People who view themselves as physically strong are more likely to admit to engaging in political violence, according to new research published in Evolution and Human Behavior. The findings indicate that strength plays a role in people’s willingness to use force in support of a political cause.
A number of previous studies have found that greater physical strength is associated with heightened aggression and dominance. But there is little research examining whether physical strength is correlated with political views and behaviors.
“I study political violence. I am interested in why people support or engage in violent antigovernment protests, armed civil conflicts, and other forms of political violence. My research combines political science with psychology,” said Henrikas Bartusevičius, a senior researcher at the Peace Research Institute Oslo and the author of the new study.
“Recently, I came across an interesting line of research, informed by evolutionary psychology, showing that physically stronger men are more aggressive. Drawing on this, I wanted to find out whether physically stronger men were also more aggressive in the domain of politics, specifically, whether they were motivated to engage in violent antigovernment protests.”

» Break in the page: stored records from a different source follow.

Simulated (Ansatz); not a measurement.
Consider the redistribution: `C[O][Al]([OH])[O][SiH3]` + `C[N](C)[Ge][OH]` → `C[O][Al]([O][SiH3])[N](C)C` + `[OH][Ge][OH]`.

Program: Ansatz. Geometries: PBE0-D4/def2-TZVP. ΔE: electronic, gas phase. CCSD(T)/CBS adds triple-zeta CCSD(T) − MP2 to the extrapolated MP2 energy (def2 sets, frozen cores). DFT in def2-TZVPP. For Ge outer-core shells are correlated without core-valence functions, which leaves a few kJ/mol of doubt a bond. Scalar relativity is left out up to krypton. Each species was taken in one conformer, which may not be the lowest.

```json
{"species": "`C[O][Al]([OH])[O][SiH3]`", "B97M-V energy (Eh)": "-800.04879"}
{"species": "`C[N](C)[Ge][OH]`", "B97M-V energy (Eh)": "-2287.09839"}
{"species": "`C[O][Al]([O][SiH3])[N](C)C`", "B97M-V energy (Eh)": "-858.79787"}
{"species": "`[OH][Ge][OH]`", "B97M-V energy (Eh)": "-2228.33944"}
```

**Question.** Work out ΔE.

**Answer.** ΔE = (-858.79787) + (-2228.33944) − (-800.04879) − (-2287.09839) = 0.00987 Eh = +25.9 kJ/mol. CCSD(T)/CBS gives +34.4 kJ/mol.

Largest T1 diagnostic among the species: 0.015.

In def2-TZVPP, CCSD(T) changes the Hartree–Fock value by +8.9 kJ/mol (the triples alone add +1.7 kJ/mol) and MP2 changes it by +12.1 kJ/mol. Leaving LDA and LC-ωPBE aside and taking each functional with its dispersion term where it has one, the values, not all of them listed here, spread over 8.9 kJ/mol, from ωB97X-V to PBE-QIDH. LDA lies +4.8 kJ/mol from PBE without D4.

For the new research, Bartusevičius surveyed 2,170 adults from South Africa, 1,000 from Venezuela, 1,574 from Nicaragua, and 1,539 from the United States. The survey asked the participants about their attendance at political demonstrations, participation in political violence over the last year, and future intentions to engage in political violence. The survey also asked, “How physically strong are you compared to other people from your sex?”
After controlling for gender, age, education, and subjective socioeconomic status, Bartusevičius found that self-perceived strength was associated with both participation in political violence and intentions to engage in political violence. He also found that gender and age influenced the relationship between self-perceived strength and political violence.
“I found that men (compared to women) and the young (compared to the old) were also more motivated to engage in violence. The three variables (strength, gender, and age), combined, explained a substantial variation in people’s motivations for violence,” Bartusevičius told PsyPost.
“The main take away from these results is that just by looking at a basic set of individual differences we can account for a considerable share of variation in people’s willingness to engage in contemporary political violence. Conventional explanations of political violence stress nuanced political, economic, cultural, and environmental factors.”
“My research suggests that we should not overlook the role of elemental individual characteristics, especially those that have been shown to relate to aggression in the interpersonal domain. In short, variables that relate to interpersonal aggression are also variables that likely relate to the use of aggression in politics,” Bartusevičius explained.
The findings are in line with another study published this year, which found that physical strength predicted the endorsement of military action to solve global conflicts.
Bartusevičius found that self-perceived strength was associated with political violence among both men and women. Previous research, in contrast, has “found that stronger men (but not stronger women) were more aggressive in dyadic (one-on-one) conflicts,” he explained. “This hints at differences between dyadic aggression and modern forms of coalitional aggression, such as violent antigovernment protests.”
Of course, physical strength is just one of many factors associated with political violence. “The correlations between strength and motivations for political violence were small,” Bartusevičius said. “This implies that one’s physical strength plays only a small role in the decision to take part in such violence. In our other studies, we identified a range of variables that were associated with political violence many times more strongly than physical strength.”
“One such variable is people’s political orientation (e.g., preference for an autocratic versus democratic form of governance). This, however, should not be a surprise: Political violence involves incompatibilities over complex political issues, and hence it seems natural that people’s orientations toward these issues play a bigger role in their motivations to engage in political violence. What is more striking is that strength — a physiological characteristic — plays a non-negligible role in such complex motivations.”
The study was correlational, meaning no causal inferences can be made at this point. “We do not know whether strength causally increases motivations for violence or, alternatively, whether some other characteristic (e.g., tendency to take risks) increases self-perceived strength and motivations for political violence,” Bartusevičius explained.
“Hence, future research should explore ways to assess whether strength causally relates to motivations for violence. Also, future studies should explore the role of strength (and other characteristics) of political leaders, whose decisions over political violence (e.g., whether to initiate it or not) might be much more consequential than those of ordinary citizens.”
The study, “Physical strength predicts political violence“, was published online May 10, 2021.